And so there's a, you know, an exercise that I walk people through. There's a time audit that I recommend CEOs do so that they cons, consistently reassess the value of their time and ask themselves the question. Am I filling my day with the things that will drive the highest value to my business? Or have I reached the point where it is actually ROI positive for me to delegate that out because I would make more money by buying back my time.


Kathryn Thompson: So amazing. And that's basically what you help your clients with, right? Is this big, big part of it is helping them identify. Cause that was gonna be my question is like how do you know when it's time to shift the low level stuff to and hire team? 

Jhana Li: Yeah, absolutely. It's, it's at early stages, something that I help CEOs with directly.

But the reality is Catherine, like for many of the larger CEOs in your audience, it's something their operators should be [00:09:00] doing for them. Like the operator's job is to optimize everyone's time in the business, including and starting with the CEOs. Yeah. So CEOs don't necessarily always like their operator like.

Budding into their calendar that way. But if you give them the opportunity to say, Hey, audit me. Tell me what I should be doing. Tell me what should be coming off my plate, and then hire the person or build the system or automate the thing so I don't have to do it anymore. That's their job, right? It's just a matter of whether you are freeing up enough of their time and you're asking them for that.

Kathryn Thompson: Yeah, which is a big one I think, because if, if you're a C E O that's scaling, there's that control factor. Like, how do I relinquish control to the operator? Am I giving them the freedom to do this and or am I staying in the weeds of my company out of control and have I made that identity shift? Exactly.

Jhana Li: Exactly. To step up. Without number, without pitfall number one, we can't get to pitfall number two, right? Like if we continue to believe that our company comes just [00:10:00] down to us and what we can make happen, we're never going to give up the things that need to come off our plate so we can continue to show up at our best for our business.

Kathryn Thompson: Yeah. So brilliant. And then, then number two hinges on number three. Totally. 

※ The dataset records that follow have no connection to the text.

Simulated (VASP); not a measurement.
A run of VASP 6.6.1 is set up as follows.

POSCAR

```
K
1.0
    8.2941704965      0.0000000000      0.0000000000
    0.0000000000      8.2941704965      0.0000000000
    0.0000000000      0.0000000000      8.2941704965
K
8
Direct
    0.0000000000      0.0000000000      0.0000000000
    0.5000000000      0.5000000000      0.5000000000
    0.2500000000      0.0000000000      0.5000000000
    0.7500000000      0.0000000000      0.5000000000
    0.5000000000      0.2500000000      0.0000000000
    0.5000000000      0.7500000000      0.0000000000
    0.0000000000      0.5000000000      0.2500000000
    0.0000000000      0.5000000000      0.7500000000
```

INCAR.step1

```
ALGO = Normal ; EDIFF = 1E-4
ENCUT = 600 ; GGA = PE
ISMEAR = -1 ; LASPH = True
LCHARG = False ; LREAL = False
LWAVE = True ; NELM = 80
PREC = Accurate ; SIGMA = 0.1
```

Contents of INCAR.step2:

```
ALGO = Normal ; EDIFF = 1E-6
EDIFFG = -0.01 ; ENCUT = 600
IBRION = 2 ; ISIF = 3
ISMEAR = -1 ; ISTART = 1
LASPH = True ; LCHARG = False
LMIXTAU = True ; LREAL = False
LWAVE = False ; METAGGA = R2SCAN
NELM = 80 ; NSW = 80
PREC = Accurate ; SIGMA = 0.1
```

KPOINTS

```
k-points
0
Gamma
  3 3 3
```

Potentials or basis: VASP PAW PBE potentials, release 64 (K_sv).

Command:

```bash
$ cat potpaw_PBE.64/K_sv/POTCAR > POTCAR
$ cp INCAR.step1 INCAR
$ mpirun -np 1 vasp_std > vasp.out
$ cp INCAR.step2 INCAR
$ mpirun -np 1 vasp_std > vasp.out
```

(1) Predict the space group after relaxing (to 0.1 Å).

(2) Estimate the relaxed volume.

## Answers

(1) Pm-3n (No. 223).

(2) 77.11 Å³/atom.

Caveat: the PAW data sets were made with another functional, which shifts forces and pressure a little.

Jhana Li: Yes. These things all linked together. Absolutely. Yeah. So number three to remind everybody is around strategy. Um, and again, i I will refer to what made you successful when you were small, when you were small. Success was all about what you said yes to.

Yes. I will try that, Mr. Client. Yes, we'll go after that niche. Yes, I will attempt this new service that I've never done before, but let's just try it, right? Like yes, always. Yes, all the time. That's what made you successful. You needed that like hyper creativity, rapid trial and error. That's how you found your product fit.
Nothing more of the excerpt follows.